Article VI of the Articles of Compact in the Northwest Ordinance of 1787 prohibited slavery and involuntary servitude. Slavery, however, remained in the Indiana Territory. It was a continuing political issue as citizens prepared for statehood.
Beginning in the Northwest Territory, Article VI was generally interpreted to apply on passage in 1787. Slaves in the territory before that date, therefore, remained slaves.
Many petitions were sent to Congress from pro-slavery citizens in the territory asking for relief from Article VI for economic reasons. Congress did not allow slavery, but territory officials continued to evade Article VI with indenture laws.
From extensive evidence, "it is evident that for some purposes slaves and indentured servants had the status of property - to be bought and sold and bequeathed by will." Territorial courts did, however, try cases that freed blacks wrongfully held.
The 1800 federal census recorded 135 slaves and 163 free blacks in the territory. The 1810 census recorded 237 slaves and 393 free blacks.
Anti-slavery citizens gained a majority in the General Assembly after the formation of Illinois Territory in 1809 since "the eastern portion of the territory, [was] populated largely by settlers from eastern states and by those from the southern states who had emigrated because of their dislike of slavery." In December 1810, the General Assembly repealed the slave laws. It did not, however, end existing indentures, and abuses continued.
Sources: Barnhart and Riker, 355; Ewbank and Riker, 138-39; Thornbrough, 6-7, 13, 16, 17; Woollen, 83-85.

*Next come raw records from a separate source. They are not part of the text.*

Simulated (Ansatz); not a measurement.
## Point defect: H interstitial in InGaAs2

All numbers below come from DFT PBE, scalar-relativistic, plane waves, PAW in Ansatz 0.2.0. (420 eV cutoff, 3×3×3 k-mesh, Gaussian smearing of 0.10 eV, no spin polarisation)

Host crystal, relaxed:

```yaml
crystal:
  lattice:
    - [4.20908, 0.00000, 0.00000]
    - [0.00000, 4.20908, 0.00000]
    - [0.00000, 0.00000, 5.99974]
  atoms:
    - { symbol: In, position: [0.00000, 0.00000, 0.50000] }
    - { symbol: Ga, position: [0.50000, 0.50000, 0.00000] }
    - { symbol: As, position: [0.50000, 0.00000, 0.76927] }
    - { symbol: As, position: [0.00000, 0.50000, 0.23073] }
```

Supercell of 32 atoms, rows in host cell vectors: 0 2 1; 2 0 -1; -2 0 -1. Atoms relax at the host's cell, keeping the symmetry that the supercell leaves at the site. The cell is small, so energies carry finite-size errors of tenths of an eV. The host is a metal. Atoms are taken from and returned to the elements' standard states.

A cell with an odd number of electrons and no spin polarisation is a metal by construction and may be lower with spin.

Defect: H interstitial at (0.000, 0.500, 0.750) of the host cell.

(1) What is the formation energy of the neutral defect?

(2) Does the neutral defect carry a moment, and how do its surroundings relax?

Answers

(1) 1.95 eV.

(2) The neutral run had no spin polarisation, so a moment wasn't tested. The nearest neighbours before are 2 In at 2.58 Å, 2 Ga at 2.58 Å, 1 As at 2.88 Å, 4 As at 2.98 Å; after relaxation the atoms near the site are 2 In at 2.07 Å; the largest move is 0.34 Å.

This document, signed by Peter McDonald, Coroner, is the official certification of James N. Wood and Charles Beggs as delegates from Clark County to the Vincennes convention on slavery in December 1802. This most probably is the first election by the citizens of Indiana Territory.
On November 22, 1802, Governor William Henry Harrison called for an election of delegates from the four counties for a convention in Vincennes on December 20, 1802. The convention was to consider "the propriety of repealing the sixth article" of the Northwest Ordinance, which prohibited slavery.
The convention "petition to Congress dated December 28 requested the suspension [of Article VI for ten years] on the grounds that desirable settlers were forced to move west of the Mississippi [River] because they could not bring their slaves into Indiana Territory. It was also requested that the slaves and their children that would be brought into the territory during the proposed suspension should remain slaves after the ten years had passed." Congress did not act favorably on the petition.
Petitions on the slavery question continued to be sent to Congress from Indiana Territory. In 1808, General W. Johnston, chairman of the congressional committee that had reviewed many of the petitions, presented an emotional report (excerpted following) against slavery:
"[morals and manners may be affected] when men are invested with an uncontrolled power over a number of friendless human beings held to incessant labor; when they can daily see the whip hurrying . . . the young, the aged, the infirm, the pregnant woman, and the mother with her suckling infant to their daily toil . . . when they can barter a human being with the same unfeeling indifference that they barter a horse; part the wife from her husband, and . . . the child from its mother . . . . At the very moment that the progress of reason and general benevolence is consigning slavery to its merited destination . . . must the Territory of Indiana take a retrograde step into barbarism . . . .
"your committee are of opinion that slavery cannot and ought not to be admitted into this Territory."